Cardinality of algebraic extensions of an infinite field.

An exercise in Lang's algebra book is: let $k$ an infinite field, and $E$ an algebraic extension of $k$. Then $E$ has the same cardinality as $k$. How can one can prove this?

HINT: First prove that $k[x]$ and $k$ have the same cardinality, you can do that by showing that $k[x]\cong\bigcup k^n$, and by induction $k^n$ and $k$ have the same cardinality, so $|k[x]|=\aleph_0\cdot|k|=|k|$; then show there is a surjection from $k[x]$ onto $E$, and an injection from $k$ into $E$. Conclude the wanted equality.

(Note that this makes a heavy use of the axiom of choice, and indeed without the axiom of choice one might have a counterexample of an algebraic closure of the rational numbers which is not countable.)

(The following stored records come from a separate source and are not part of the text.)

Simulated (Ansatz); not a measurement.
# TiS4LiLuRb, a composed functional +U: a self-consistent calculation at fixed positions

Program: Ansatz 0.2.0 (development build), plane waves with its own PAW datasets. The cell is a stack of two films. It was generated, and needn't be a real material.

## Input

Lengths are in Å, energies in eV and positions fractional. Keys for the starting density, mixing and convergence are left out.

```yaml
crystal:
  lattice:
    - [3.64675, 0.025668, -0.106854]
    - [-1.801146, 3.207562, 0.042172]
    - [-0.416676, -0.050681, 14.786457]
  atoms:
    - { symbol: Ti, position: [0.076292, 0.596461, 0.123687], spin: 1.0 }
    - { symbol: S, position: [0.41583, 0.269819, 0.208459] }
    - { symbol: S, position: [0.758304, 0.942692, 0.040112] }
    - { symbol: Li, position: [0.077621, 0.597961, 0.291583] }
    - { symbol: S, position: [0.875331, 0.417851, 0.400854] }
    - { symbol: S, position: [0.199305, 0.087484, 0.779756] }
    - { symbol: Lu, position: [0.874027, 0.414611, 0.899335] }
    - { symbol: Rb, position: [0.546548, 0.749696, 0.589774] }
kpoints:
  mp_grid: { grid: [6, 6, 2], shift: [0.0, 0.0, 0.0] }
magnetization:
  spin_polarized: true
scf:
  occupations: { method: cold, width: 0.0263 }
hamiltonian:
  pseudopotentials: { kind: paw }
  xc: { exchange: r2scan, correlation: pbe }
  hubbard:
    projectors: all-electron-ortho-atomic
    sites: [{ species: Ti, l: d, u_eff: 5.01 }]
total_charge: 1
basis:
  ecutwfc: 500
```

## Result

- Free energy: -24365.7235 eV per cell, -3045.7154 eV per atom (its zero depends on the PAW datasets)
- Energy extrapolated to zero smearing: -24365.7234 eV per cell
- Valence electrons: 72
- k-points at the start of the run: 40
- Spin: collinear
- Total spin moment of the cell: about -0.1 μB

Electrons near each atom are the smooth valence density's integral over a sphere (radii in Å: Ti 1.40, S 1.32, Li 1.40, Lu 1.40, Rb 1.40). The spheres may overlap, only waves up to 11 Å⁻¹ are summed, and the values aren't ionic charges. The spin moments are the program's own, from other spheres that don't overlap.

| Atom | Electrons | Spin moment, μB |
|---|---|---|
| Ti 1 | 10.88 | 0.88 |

There is a canonical map $\operatorname {minpol}:E\to k[X]$ sending an element $e\in E$ to its minimal polynomial $\operatorname {minpol}_e(X)\in k[X]$ over $k$.
Since the image $\operatorname {minpol}(E)\subset k[X]$ contains all the affine polynomials $X-q \;(q\in k)$, that image $\operatorname {minpol}(E)$ has the same cardinality as $k$ (since $k$ and $k[X]$ have same cardinality, as already remarked by Asaf).
Since the fibers of $\operatorname {minpol}: E\to \operatorname {minpol}(E)$ are finite and non empty, the set $E$ also has the cardinality of $k$, as desired.